Philip Hughes and Ian Kennedy have not won a game this season. Joba Chamberlain lasted 2 1/3 innings in his first major league start. Chamberlain and Hughes have the potential to become top flight starting pitchers, and Kennedy, although less spectacular, has the skills to become a solid major leaguer. So, what is wrong?

Hughes Has 5 Starts in AAA

Philip Hughes has been in the Yankees’ organization since 2004, when he broke in with the Rookie League Gulf Coast Yankees. Hughes has spent four seasons in the minors, but has made only 5 starts in Triple A, for a total of 28 2/3 innings. He has 23 Double A starts, and while it must be noted that many teams stock their Double A, not their Triple A teams with their best prospects, Triple A lineups are probably stronger.

Kennedy Has Pitched 43 Innings in Triple A

Ian Kennedy started out with the short season A- Staten Island Yankees in 2004. He has made 28 minor league starts, working a total of 157 1/3 innings. Kennedy made 6 Triple A starts in 2007 and 2 more this season. He has pitched 43 innings in Triple A, striking out 42 batters.

Joba Has But 1 Triple A Start

Joba Chamberlain has spent part of one season in the minors. He made his debut with Tampa of the Florida Coast League (A+), where he started 7 games and pitched 40 innings. He was promoted to Double A Trenton, started 7 games, and worked 40 1/3 innings, which earned him a shot with Triple A Scranton-Wilkes-Barre. After 1 start and 8 innings pitched, Joba became a Yankee.

Seaver, Guidry, and Koufax

This is crazy. Pitchers, even in 2008, must learn their trade in the minor leagues. Granted, this is not your grandfather’s baseball game, but even Tom Seaver, who was in the minors one season, made 34 starts and pitched 210 innings at Triple A. Ron Guidry pitched over 400 innings in the minors. Sandy Koufax signed with Brooklyn in 1955 as a bonus baby, which meant the Dodgers had to keep on the 25-man roster. He didn’t become Sandy Koufax until 1961 because he had to develop in the majors.

New York Pressure

It might be possible for a young pitcher with college but little professional experience to develop in San Diego, Los Angeles, or Minnesota because they are not New York. The list of highly experienced and fairly successful pitchers who met little success in New York is enormous. From the days of John “the Count” Montefusco and Ed Whitson to the more recent Jared Wright, Kevin Brown, Randy Johnson and Carl Pavano, New York has been a problem for many pitchers signing with the Yankees. When that is taken into consideration, how can the Yankees put pitchers in their early twenties under such pressure and expect them to develop?

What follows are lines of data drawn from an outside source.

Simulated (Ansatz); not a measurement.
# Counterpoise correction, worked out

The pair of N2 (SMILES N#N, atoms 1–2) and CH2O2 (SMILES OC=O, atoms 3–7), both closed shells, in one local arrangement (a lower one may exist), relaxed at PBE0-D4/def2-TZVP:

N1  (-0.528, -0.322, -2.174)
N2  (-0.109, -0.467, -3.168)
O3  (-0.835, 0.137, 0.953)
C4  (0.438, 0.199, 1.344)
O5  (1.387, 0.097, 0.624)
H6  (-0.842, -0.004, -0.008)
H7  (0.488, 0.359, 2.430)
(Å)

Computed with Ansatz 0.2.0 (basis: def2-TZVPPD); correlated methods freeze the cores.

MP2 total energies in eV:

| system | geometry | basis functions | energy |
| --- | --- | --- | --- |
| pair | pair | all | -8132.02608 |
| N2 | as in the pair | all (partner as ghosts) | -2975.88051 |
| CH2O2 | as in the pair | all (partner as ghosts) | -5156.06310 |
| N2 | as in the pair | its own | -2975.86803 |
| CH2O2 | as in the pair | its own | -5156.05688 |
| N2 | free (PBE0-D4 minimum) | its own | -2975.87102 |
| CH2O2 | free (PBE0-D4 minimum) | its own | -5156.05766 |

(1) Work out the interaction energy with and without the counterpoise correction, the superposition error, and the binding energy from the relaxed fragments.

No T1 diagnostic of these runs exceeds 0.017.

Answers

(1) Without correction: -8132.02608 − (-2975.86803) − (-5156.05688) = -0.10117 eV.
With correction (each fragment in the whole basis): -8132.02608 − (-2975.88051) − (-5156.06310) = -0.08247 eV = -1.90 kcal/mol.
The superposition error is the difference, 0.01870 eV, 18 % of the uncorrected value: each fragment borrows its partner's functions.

Roy Halladay and the Minor Leagues

Roy Halladay was Toronto’s first draft pick in 1995. In 2000, Halladay had started 13 games, appeared in 6 games in relief, and had a 10.64 ERA. He went to the minors and pitched in Dunedin under the tutelage of pitching coach Mel Queen, where he worked on correcting his delivery. Halladay stopped relying on trying to throw the ball past every hitter, refined his arm angle to get more movement on the ball. He was promoted to Double A Tennessee after about six weeks, and then to Triple A Syracuse, where he spent six more weeks, and then back to Toronto. Roy was 23 years old at the time.

Joba is a Different Situation

The Joba Chamberlain situation is different since he has shown, at least on a limited basis, that he can succeed pitching an inning or two in relief, but the Yankees objective is to have Joba become a top starting pitcher, which is a realistic objective. What is unrealistic is having him learn and develop at Yankee Stadium.